Trucking news: ATA reports that its For-Hire Truck Tonnage index is down 2.2 percent
Jeff Berman, Group News Editor -- Logistics Management, 5/27/2009
ARLINGTON, Va.—In another sign that the economy still has a ways to go before it fully recovers, the American Trucking Associations reported this week that its tonnage index was down again in April for the second consecutive month.
The ATA said that its advanced seasonally adjusted For-Hire Truck Tonnage Index was down 2.2 percent in April, following a 4.5 percent decline in March. This index started the year fairly strong, with a 4.5 percent cumulative gain in January and March.
The ATA’s seasonally -adjusted index equaled 99.2 (2000=100), which represents its lowest level since November 2001. March’s index was also dismal at 101.4, which at that time was the lowest level it had seen since March 2002.
And its not seasonally adjusted (NSA) index, which represents the change in tonnage actually hauled by the fleets before any seasonal adjustment, was down 2.9 percent from March at 101.6. The ATA’s not seasonally adjusted index in March was up 10.2 percent over February at 104.7, indicating that fleets reported higher volumes in January. But ATA officials said that this gain falls short of the typical 15-20 percent increase that typically occurs from February to March.
Another sign that tonnage levels remain depressed is that tonnage contracted 13.2 percent year-over-year in April, representing the worst year-over-year decrease of the current cycle and the largest drop in 13 years, according to the ATA. This comes on the heels of a 12.2 percent annual contraction from March 2009 to March 2008.
Bob Costello, ATA Chief Economist, said truck tonnage is being impacted by the recession and the massive inventory correction that the supply chain is currently undergoing.

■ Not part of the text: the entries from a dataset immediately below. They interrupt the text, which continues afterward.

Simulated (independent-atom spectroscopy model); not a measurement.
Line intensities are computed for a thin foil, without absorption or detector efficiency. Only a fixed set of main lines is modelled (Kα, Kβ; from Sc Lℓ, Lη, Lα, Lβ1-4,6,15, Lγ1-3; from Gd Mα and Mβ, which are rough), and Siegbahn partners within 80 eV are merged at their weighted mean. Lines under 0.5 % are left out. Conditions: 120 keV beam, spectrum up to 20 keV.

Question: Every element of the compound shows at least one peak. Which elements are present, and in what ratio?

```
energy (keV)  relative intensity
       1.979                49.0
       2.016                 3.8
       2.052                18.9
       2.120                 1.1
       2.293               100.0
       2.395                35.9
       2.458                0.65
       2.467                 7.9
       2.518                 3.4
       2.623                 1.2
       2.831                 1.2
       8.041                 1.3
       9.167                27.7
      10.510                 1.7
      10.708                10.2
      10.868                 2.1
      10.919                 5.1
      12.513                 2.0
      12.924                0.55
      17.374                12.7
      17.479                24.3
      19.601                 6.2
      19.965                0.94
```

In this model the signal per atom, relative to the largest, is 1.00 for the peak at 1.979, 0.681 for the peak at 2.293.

“While most key economic indictors are decreasing at a slower rate, the year-over-year contractions in truck tonnage accelerated because businesses are right-sizing their inventories, which means fewer truck shipments,” Costello said. “The absolute dollar value of inventories has fallen, but sales have decreased as much or more, which means that inventories are still too high for the current level of sales. Until this correction is complete, freight will be tough for motor carriers.” Costello added that truck freight has yet to hit bottom and it could be a few more months before this occurs.
Similar views and observations were heard during April’s National Shippers Strategic Council (NASSTRAC) annual conference in Orlando, Fla., with trucking executives telling LM that business conditions and volumes started to appear “less worse” in recent weeks, but there is still ways to go before a full recovery is seen.
Last month, Stephens Inc. Managing Director Thom Albrecht wrote in a research note that despite a few inferences that freight volumes are seeing moderating declines and/or even establishing a floor, nothing suggests any sort of measurable recovery. And even though tonnage has seen gains in recent months Albrecht pointed out tonnage has not seen these current low levels since September 2003.
Albrecht told LM in an interview that he focuses on the not seasonally adjusted index on a year-over-year basis for an “apples-to-apples” comparison.
“This is what the actual truckers feel out there,” he said. “I’m not a big fan of seasonally adjusted data.”
Trucking serves as a barometer of the U.S. economy, because it represents nearly 70 percent of tonnage carried by all modes of domestic freight transportation, including manufactured and retail goods, according to the ATA. The ATA notes that it hauled 10.2 billion tons of freight in 2008, and that motor carriers collected $660.3 billion—or 83.1 percent—of total revenue earned by all transport modes.